I'd also suggest using FileIO.jl for loading images which will the faster JpegTurbo.jl to load the images.

If more control over the image loading is desired, like converting to a color upon reading or loading an image into a smaller size (much faster if it'll be downsized during training anyway) , one could also use JpegTurbo.jl directly:

function ImageNet(dir; C = RGB{N0f8}, preferred_size = nothing)
    files = FileDataset(identity, path, "*.JPEG").paths
    return mapobs((f -> JpegTurbo.jpeg_decode(C, f; preferred_size), loadlabel), files)
end

# load as grayscale and smaller image size
data = ImageNet(IMAGENET_DIR; C = Gray{N0f8}, preferred_size = (224, 224))
adrhill commented 2 years ago

Thanks a lot, loading smaller images with JpegTurbo is indeed much faster! I've also added a lookup-table wnid_to_label to the metadata. Once you know the label, you can access class names and descriptions by indexing the corresponding metadata entries, e.g. metadata["class_names"][label].

adrhill commented 2 years ago

JpegTurbo's preferred_size keyword already returns images pretty close to the desired 224x224 size. At the cost of losing a couple of pixels, we could skip the second resizing in resize_smallest_dimension, which allocates and instead directly center_crop, which is just a view.
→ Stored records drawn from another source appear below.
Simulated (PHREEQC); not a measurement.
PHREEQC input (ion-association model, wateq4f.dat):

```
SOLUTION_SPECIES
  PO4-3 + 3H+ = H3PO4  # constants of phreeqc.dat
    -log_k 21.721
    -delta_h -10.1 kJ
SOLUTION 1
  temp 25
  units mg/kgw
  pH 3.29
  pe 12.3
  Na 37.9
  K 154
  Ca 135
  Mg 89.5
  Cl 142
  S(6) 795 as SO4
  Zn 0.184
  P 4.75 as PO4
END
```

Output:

adrhill commented 2 years ago

I've done some local benchmarks: Current commit cac14d2 with JpegTurbo loading smaller images:

julia> using MLDatasets

julia> dataset = ImageNet(Float32, :val);

julia> @benchmark dataset[1:16]
BenchmarkTools.Trial: 44 samples with 1 evaluation.
 Range (min … max):  104.413 ms … 143.052 ms  ┊ GC (min … max):  7.28% … 18.57%
 Time  (median):     113.164 ms               ┊ GC (median):    10.80%
 Time  (mean ± σ):   115.515 ms ±   9.030 ms  ┊ GC (mean ± σ):  10.46% ±  3.68%

    ▃          █                                                 
  ▇▄█▄▁▁▄▄▇▇▇▄▄█▄▇▄▄▇▁▄▁▄▁▁▄▁▄▄▁▄▁▁▄▄▁▁▁▄▁▁▁▁▁▄▁▄▁▁▁▄▁▁▁▁▁▁▁▁▁▄ ▁
  104 ms           Histogram: frequency by time          143 ms <

 Memory estimate: 131.78 MiB, allocs estimate: 2050.

Without resize_smallest_dimension, using only center_crop:

julia> @benchmark dataset[1:16]
BenchmarkTools.Trial: 57 samples with 1 evaluation.
 Range (min … max):  80.594 ms … 103.226 ms  ┊ GC (min … max):  7.43% … 19.03%
 Time  (median):     86.954 ms               ┊ GC (median):     8.95%
 Time  (mean ± σ):   88.287 ms ±   5.683 ms  ┊ GC (mean ± σ):  10.90% ±  3.57%

    ▄ ▄ ▁▁ █▄  ▁▄   ▁    ▁  ▁▁ ▁   ▄   ▁ ▁   ▁           ▁      
  ▆▆█▆█▁██▁██▆▁██▆▁▆█▁▁▆▁█▁▆██▆█▁▁▁█▆▁▆█▁█▁▁▁█▁▁▁▆▁▁▁▁▁▁▁█▁▁▁▆ ▁
  80.6 ms         Histogram: frequency by time          101 ms <

 Memory estimate: 115.96 MiB, allocs estimate: 1826.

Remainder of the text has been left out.